Grenfell Tower fire. Grenfell Tower fire.

The law firm that secured a nine-figure settlement in a building collapse in Philadelphia has filed a lawsuit in the city’s Common Pleas Court over the deadly 2017 fire in London’s Grenfell Tower apartment building.

The June 2017 fire engulfed the 24-story building in the North Kensington section of West London and left 72 dead, as well as 70 injured. Friday will mark the two-year anniversary of the disaster. The Pennsylvania statute of limitations would run on that date.

A copy of the 575-page complaint, obtained by The Legal, indicates that the complaint was filed with the Philadelphia Court of Common Pleas late last week by Robert Mongeluzzi of Saltz Mongeluzzi Barrett & Bendesky, as well as attorney Mark DiCello of the Ohio firm DiCello Levitt.

Mongeluzzi declined to comment for the article Monday, saying in an emailed statement, “It would be premature to discuss this matter before the news conference at 11 a.m. in our office tomorrow.”

The firm is set to have a press conference at 11 a.m. Tuesday at its offices in One Liberty Place.

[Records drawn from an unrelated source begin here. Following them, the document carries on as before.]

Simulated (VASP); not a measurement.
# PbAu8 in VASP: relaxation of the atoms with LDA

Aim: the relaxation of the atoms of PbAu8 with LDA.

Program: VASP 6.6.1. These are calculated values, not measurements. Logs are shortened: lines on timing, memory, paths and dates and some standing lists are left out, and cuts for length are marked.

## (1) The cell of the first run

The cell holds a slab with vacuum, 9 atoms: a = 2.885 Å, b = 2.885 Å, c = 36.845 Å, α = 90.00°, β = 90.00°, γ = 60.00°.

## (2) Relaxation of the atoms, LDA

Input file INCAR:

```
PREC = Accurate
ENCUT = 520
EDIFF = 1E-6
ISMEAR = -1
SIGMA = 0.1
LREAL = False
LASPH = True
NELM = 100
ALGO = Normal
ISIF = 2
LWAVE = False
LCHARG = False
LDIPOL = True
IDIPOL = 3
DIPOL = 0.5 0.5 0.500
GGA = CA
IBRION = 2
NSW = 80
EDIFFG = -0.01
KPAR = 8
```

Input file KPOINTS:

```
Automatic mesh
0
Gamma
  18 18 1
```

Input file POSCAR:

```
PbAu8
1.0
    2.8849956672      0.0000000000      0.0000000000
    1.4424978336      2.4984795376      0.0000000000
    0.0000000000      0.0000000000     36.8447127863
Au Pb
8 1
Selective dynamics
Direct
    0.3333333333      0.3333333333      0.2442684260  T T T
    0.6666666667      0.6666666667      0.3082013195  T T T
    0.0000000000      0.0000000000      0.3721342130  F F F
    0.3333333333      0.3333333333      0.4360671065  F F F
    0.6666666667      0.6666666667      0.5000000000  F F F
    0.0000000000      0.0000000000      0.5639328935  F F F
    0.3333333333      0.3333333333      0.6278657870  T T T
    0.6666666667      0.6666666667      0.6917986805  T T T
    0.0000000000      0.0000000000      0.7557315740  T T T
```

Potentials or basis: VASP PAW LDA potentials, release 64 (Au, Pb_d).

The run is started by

Mongeluzzi and his firm are well known for handling large-scale, complex litigation, including taking a leading role in the record-breaking litigation over a Salvation Army building collapse in Center City Philadelphia, which was resolved with a $227 million settlement in 2017.

The lawsuit names more than 200 plaintiffs, and just four defendants: Whirlpool Corp., Arconic Inc., Alcoa Inc., which is Arconic’s predecessor company, and Saint-Gobain, doing business as Celotex.

According to the complaint, the fire began due to an alleged wiring and crimping defect in a Whirlpool refrigerator. After the fire started, cladding made by Arconic and insulation from Celotex allegedly caused the fire to spread rapidly throughout the building.

According to the complaint, the building burned for more than 60 hours. The blaze left 72 people dead, including one person who died a month after the incident, and dozens were injured.

The complaint contended there is jurisdiction in Pennsylvania because Arconic and Celotex are both Pennsylvania citizens. The complaint contends that decisions behind the design and marketing of the cladding happened in the company’s Pittsburgh facilities, and that the decision-making process for the insulation that Celotex designed and marketed was handled at that company’s facilities in Malvern, Pennsylvania.

An Arconic spokeswoman said, “We have no comment on any potential litigation. We continue to support the public inquiry and the investigations by the authorities.”

The BBC first reported that the lawsuit over the London fire was set to be filed in Philadelphia.

In a statement to the press, a Whirlpool spokeswoman said the products are safe, investigations by the U.K.’s Department of Business, Energy and Industry Strategy and Whirlpool found no evidence of fault, and the company is committed to assisting with the Grenfell Tower inquiry in any way it can.

“While the inquiry is ongoing, it would be inappropriate to comment further at this time,” the statement said.

Alcoa and Celotex each did not return a message seeking comment Monday.